This isn’t the season or reason to go along to get along

The world’s gone nuts,” a seasoned teacher said to me recently. “I’m punching the clock for a few more months until I retire, just trying to shut my mouth and stay out of trouble… but I hate it.”
I asked why.
“Why? Because the kids are stone wrong about so much and we’re all afraid to say something. We discipline a kid and then get reprimanded for it. If we’re not reprimanded we’re ‘spoken to’ about it by a kid administrator who knows less than them about life.”
So why not stand up?
“Standing up puts a target on my back. I just want to get out and get gone.”
We talked for more than an hour, and I asked if I could talk about the conversation in the paper. He agreed. “But don’t use my name.”
I won’t use it, or the school district from which he’s fixing to retire… but I think that’s as much the problem as the things he’s complaining about.
I don’t believe people are hungry for insanity. I don’t think they clamor to be coddled in the errors of their ways. I think a sizable group of folks are waiting for someone with the education and authority to rise up and yell, “Wait one minute here! Have we lost our minds?”
Folks know things are out of whack and that some folks like things out of whack, and that many folks shout down folks for questioning the swirling tides of inanity that make up so much of our culture today.

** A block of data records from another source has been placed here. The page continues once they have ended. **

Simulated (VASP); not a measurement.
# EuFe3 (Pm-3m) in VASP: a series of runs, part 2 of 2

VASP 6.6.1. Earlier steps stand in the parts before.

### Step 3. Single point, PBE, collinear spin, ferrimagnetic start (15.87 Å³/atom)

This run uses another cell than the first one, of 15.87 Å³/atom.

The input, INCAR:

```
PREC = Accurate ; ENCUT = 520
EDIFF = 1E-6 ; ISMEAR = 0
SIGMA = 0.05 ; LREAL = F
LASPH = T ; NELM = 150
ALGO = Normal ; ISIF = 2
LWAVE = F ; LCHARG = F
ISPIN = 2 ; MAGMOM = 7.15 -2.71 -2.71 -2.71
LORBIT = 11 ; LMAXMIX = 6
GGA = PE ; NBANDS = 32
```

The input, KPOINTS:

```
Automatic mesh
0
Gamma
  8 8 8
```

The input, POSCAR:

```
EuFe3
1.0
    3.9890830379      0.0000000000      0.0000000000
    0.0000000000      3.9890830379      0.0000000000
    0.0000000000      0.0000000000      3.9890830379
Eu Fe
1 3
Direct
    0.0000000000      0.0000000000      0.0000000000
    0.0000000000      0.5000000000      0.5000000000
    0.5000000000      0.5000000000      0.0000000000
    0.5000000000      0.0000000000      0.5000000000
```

I also know that week after week folks show up to hear time-tested truths about life on Sunday morning. They come to hear the gospel and even the dreaded 3-letter “S” word Jesus used to tell the adulterous woman to avoid wrongdoing as she moved forward in the mercy she’d been shown.
I know that an awful lot of folks send me messages and dial my number when their situation has hit the skids, and they know all I have is a Bible and truths that predate this discombobulated era by millenia… Yet, that’s where they turn.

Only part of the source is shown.